Communal peace

Updated 15 Sep 2020


OVER the past several weeks, the situation vis-à-vis sectarian peace in Pakistan has been extremely fragile. Reportedly, due to some controversial remarks made from the pulpit during Muharram, and the resulting reaction from clerics, significant polarisation has been witnessed in society.

Perhaps the most worrying manifestation of this was witnessed last week in Karachi, when three rallies were taken out by religious groups in honour of the companions of the Holy Prophet (PBUH). Particularly massive was Friday’s rally — organised by followers of the Deobandi school — and Saturday’s event, sponsored by Barelvi clerics. A relatively smaller event was held on Sunday by the Ahle Hadith school of thought.
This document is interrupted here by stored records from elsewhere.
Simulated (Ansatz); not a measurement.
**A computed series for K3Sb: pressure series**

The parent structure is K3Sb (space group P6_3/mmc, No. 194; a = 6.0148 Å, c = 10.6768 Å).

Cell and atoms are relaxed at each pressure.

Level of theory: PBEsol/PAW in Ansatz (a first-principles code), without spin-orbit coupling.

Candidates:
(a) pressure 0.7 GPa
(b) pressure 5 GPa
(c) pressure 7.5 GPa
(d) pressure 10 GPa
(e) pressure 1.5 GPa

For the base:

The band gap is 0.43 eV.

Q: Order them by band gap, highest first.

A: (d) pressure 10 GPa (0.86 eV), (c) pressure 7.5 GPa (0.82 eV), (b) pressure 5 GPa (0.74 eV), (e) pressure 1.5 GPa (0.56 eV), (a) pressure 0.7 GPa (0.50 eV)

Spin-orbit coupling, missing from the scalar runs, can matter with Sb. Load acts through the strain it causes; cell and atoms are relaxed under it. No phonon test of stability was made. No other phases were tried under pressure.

While it is everyone’s democratic right to protest peacefully, the presence of banned hate groups in the rallies, as well as the raising of takfiri slogans in at least one rally, does not bode well for communal peace.

This newspaper has long argued that there can be no justification for hate speech from the pulpit targeting any sect, religion or their revered personalities. From the 1980s onwards, Pakistan has seen horrific bouts of sectarian violence, and the misuse of the microphone by clerics has played a central role in stirring up sectarian zeal.

In the current age, with news and rumours reaching countries within minutes thanks to social media, the situation is even more delicate. Therefore, it is incumbent upon the state and ulema to play their roles to prevent sectarian hatred from spreading. The government must ensure that pulpits are not misused to demonise any community and propagate sectarian views, and that action is taken against violators as per the law.

Clerics, on the other hand, have an equally important job; instead of working up their flock into a frenzy, ulema of all sects must cooperate to create an atmosphere of harmony. If controversial remarks are reported on social media or elsewhere, ulema and community leaders must work to defuse the situation. Pakistan cannot afford to be caught in the maelstrom of communal hatred.